2.5. Operators
Assignment (=)
=Assignment. The left operand must be an identifier, and the right must result in a value or reference as appropriate.
Basic arithmetic (+, -, /, *, %)
+, -, /, *, %Basic arithmetic, applied to left and right operands. The + operator can also concatenate strings.
Compound assignment (arithmetic)
+=, -=, /=, *=, %=Arithmetic operation between left and right operands, where the left must be an identifier, to which the result is assigned.
Increment and decrement (++, --)
++, --Increment and decrement operations with implicit assignment. These take just one argument, which must be an identifier of a simple data type. The value will be changed and assigned back to the identifier. These operators may be placed in either prefix or postfix positions - with the former the evaluated value of the statement will be the newly calculated value, with the latter the original value is returned.
Bitwise operators
|, ^, &, ~, |=, &=, ^=Bitwise operations: or, exclusive or, and, not. The second set include assignment and are analogous to the arithmetic versions. These can be applied to any of the simple value types. (There is no assignment operator associated with ~ because this is a unary operator. The equivalent operation is just a = ~a).
Bit shift (<<, >>)
<<, >>Bit shift operations, shifting the left operand a number of bits according the right operand.
Compound assignment (bit shift)
<<=, >>=Bit shift operations, shifting the left operand a number of bits according the right operand. The left operand must be an identifier, to which the result is assigned.
Equality (==)
==Equality test. Evaluates to a bool value dependent on whether the left and right operands are equal. In the case of value types this means their values are equal, in the case of reference types that the objects are the same instance. An exception to this rule is the string type, which is tested for equality by value.

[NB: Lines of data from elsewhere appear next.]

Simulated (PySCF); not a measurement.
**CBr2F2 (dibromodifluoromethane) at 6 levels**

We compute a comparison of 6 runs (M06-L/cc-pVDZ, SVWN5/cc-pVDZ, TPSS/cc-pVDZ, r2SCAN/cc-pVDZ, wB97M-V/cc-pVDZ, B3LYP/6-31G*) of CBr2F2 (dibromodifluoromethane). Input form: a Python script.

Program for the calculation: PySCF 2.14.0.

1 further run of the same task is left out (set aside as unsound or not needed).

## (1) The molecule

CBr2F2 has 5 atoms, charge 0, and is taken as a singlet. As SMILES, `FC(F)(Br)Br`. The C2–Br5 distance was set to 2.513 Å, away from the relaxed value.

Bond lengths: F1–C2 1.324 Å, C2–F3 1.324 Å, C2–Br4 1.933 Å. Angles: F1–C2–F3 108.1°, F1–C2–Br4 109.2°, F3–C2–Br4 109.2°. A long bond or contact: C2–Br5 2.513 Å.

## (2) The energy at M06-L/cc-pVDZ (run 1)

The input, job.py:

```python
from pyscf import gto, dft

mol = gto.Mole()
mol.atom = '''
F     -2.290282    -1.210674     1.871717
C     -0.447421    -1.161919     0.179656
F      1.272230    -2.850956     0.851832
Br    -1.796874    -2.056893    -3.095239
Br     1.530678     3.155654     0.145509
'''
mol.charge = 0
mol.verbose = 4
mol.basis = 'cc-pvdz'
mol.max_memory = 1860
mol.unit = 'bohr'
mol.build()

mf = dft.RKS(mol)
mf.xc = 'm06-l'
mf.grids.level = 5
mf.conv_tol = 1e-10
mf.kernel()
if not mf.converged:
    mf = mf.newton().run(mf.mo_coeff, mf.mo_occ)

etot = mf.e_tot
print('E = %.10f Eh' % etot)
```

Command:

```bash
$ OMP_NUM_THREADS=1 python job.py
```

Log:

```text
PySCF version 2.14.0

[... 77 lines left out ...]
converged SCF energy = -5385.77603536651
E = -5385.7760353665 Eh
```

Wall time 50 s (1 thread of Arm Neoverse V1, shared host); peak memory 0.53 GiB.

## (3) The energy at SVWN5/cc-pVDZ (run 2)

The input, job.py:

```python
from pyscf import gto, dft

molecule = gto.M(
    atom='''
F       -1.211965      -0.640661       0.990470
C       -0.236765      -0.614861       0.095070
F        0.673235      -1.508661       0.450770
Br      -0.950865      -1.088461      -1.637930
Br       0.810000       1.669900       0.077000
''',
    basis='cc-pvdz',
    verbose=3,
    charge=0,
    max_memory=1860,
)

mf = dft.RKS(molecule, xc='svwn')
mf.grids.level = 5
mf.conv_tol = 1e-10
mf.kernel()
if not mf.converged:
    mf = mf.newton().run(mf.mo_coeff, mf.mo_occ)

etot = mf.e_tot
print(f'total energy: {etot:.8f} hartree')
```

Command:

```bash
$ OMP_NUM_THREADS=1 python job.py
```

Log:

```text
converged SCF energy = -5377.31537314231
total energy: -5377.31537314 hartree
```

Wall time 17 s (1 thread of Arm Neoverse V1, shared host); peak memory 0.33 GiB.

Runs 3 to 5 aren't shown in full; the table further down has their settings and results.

Relational and inequality (<, >, >=, <=, !=)
<, >, >=, <=, !=Inequality tests. Evaluate to a bool value dependent on whether the left and right operands are different in the manner described. These are valid for simple value data types, and the string type. For strings these operators compare the lexicographical order.
Logical operators (!, &&, ||)
!, &&, ||Logic operations: not, and, or. These operations can be applied to Boolean values - the first taking just one value the others two.
Ternary conditional (? :)
? :Ternary conditional operator. Evaluates a condition and returns either the value of the left or the right sub-expression based on whether the condition is true or false: condition ? value_if_true : value_if_false
Null coalescing (??)
??Null coalescing operator: a ?? b is equivalent to a != null ? a : b. This operator is useful for example to provide a default value in case a reference is null:
stdout.printf ("Hello, %s!\n", name ?? "unknown person");Null-conditional (?., ?[])
?., ?[]Null-conditional (“safe navigation”) operators. If the expression to the left of ?. is null, the member access or method call is skipped and the whole expression evaluates to null; otherwise it behaves like a normal . access. For example, widget?.destroy () calls destroy () only when widget is not null. A void method invoked this way is simply skipped when the receiver is null. The ?[] form does the same for element access (and slice expressions use a related ?[ … ] syntax).
Non-null assertion ((!))
(!)Non-null assertion (explicit non-null cast). This unary operator tells the compiler to treat a nullable expression as non-null, which is needed in some situations such as assigning a nullable reference to a non-nullable variable when you know the value is not null:
o1 = (!) o2;It is used most often together with strict non-null checking; see 5.3. Strict Non-Null Mode.
Membership (in)
inChecks if the right operand contains the left operand. This operator works on arrays, strings, collections or any other type that has an appropriate contains () method. For strings, it performs a substring search.
Operator overloading
Operators cannot be overloaded in Vala. There are extra operators that are valid in the context of lambda declarations and other specific tasks - these are explained in the context they are applicable.